Interest rate hikes have been temporarily put on hold, bringing relief for many Australians


(Photo: Reserve Bank of Australia)


The Reserve Bank (RBA) has put interest rates on hold temporarily following yesterday’s board meeting on April 4.


Interest rates will remain at 3.5 per cent and the cash rate target will stay at 3.6 per cent, but this still remains at its highest since May 2012.


After ten historic interest rate hikes since May 2022, renters, buyers and borrowers are sighing a breath of relief.


Acknowledging inflation has peaked, rent is skyrocketing with low vacancy rates, and increased cost of utilities, the RBA stated they will wait for the effects of the previous hikes before deciding on the next move.


RBA Governor, Phillip Lowe, released a statement on the Bank’s decision to temporarily freeze interest rates, outlining policy takes effect slowly and Australia is yet to feel the full effects of inflation.


“The Board took the decision to hold interest rates steady this month to provide additional time to assess the impact of the increase in interest rates to date and the economic outlook,” Lowe said.


“Global inflation remains very high. In headline terms it is moderating, although services price inflation remains high in many economies.


“The outlook for the global economy remains subdued, with below-average growth expected this year and next.”


While the inflation pause eases some cost of living concerns, this isn’t a permanent solution.


Lowe expects some “further tightening may well be needed” for inflation to return to its target.


“The Board’s priority is to return inflation to target. High inflation makes life difficult for people and damages the functioning of the economy,” he said.


Students across Australia are feeling the effects of high inflation as well, and many are welcoming the RBA’s decision.


As inflation increases, so too do HECS-HELP debt balances.


While there is no interest charged to the university debt, indexation is added on June 1 of each year, according to the Australian Government’s Study Assist.

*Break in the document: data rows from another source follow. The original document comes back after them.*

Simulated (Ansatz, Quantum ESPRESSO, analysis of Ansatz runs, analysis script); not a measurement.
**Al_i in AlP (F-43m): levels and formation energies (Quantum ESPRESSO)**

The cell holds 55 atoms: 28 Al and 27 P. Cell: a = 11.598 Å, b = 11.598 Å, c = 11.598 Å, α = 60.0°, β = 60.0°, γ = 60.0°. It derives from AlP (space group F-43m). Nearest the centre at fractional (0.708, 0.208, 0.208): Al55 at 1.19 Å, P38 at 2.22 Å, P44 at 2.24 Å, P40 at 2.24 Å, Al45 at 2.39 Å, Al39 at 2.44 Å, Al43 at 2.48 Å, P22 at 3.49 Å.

This indexation is tied to the cost of living price around Australia, which connects to inflation levels. Meaning high levels of inflation will inadvertently increase debts.


So, while people across Australia hold their breath to see the RBA’s findings over the year, Lowe remains certain things will improve in the long term.


“The Board remains resolute in its determination to return inflation to target and will do what is necessary to achieve that,” Lowe said.